Pyversions image1 PyPi

Installation

This project uses pipenv for installation. Some IDE’s like PyCharm also have direct support for pipenv.

> pipenv install linkml

Language Features

  • Polymorphism/Inheritance, see is_a

  • Abstract and Mixin classes

  • Control JSON-LD mappings to URIs via prefix declarations

  • Ability to refine the meaning of a slot in the context of a particular class via slot usage

Examples

LinkML can be used as a modeling language in its own right, or it can be compiled to other schema/modeling languages.

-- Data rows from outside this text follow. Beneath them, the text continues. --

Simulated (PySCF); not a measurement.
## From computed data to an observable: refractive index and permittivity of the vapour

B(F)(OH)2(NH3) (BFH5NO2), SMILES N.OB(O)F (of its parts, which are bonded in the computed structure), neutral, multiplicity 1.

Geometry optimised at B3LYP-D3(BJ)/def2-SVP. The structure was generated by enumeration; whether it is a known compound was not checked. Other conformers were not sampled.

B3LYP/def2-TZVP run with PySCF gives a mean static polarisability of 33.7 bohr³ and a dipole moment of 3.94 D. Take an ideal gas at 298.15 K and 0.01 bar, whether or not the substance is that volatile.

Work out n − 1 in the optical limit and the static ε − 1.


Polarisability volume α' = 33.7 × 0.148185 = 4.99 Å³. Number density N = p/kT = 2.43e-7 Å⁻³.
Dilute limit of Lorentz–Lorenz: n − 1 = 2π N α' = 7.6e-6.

We will use the following simple schema for illustrative purposes:

id: http://example.org/sample/organization
name: organization

types:
  yearCount:
    base: int
    uri: xsd:int
  string:
    base: str
    uri: xsd:string

classes:

  organization:
    slots:
      - id
      - name
      - has boss

  employee:
    description: A person
    slots:
      - id
      - first name
      - last name
      - aliases
      - age in years
    slot_usage:
      last name :
        required: true

  manager:
    description: An employee who manages others
    is_a: employee
    slots:
      - has employees

slots:
  id:
    description: Unique identifier of a person
    identifier: true

  name:
    description: human readable name
    range: string

  aliases:
    is_a: name
    description: An alternative name
    multivalued: true

  first name:
    is_a: name
    description: The first name of a person

  last name:
    is_a: name
    description: The last name of a person

  age in years:
    description: The age of a person if living or age of death if not
    range: yearCount

  has employees:
    range: employee
    multivalued: true
    inlined: true

  has boss:
    range: manager
    inlined: true

Note that this schema does not illustrate the more advanced datamodel features like in Biolink Model.

Generators

JSON Schema is a schema language for JSON documents.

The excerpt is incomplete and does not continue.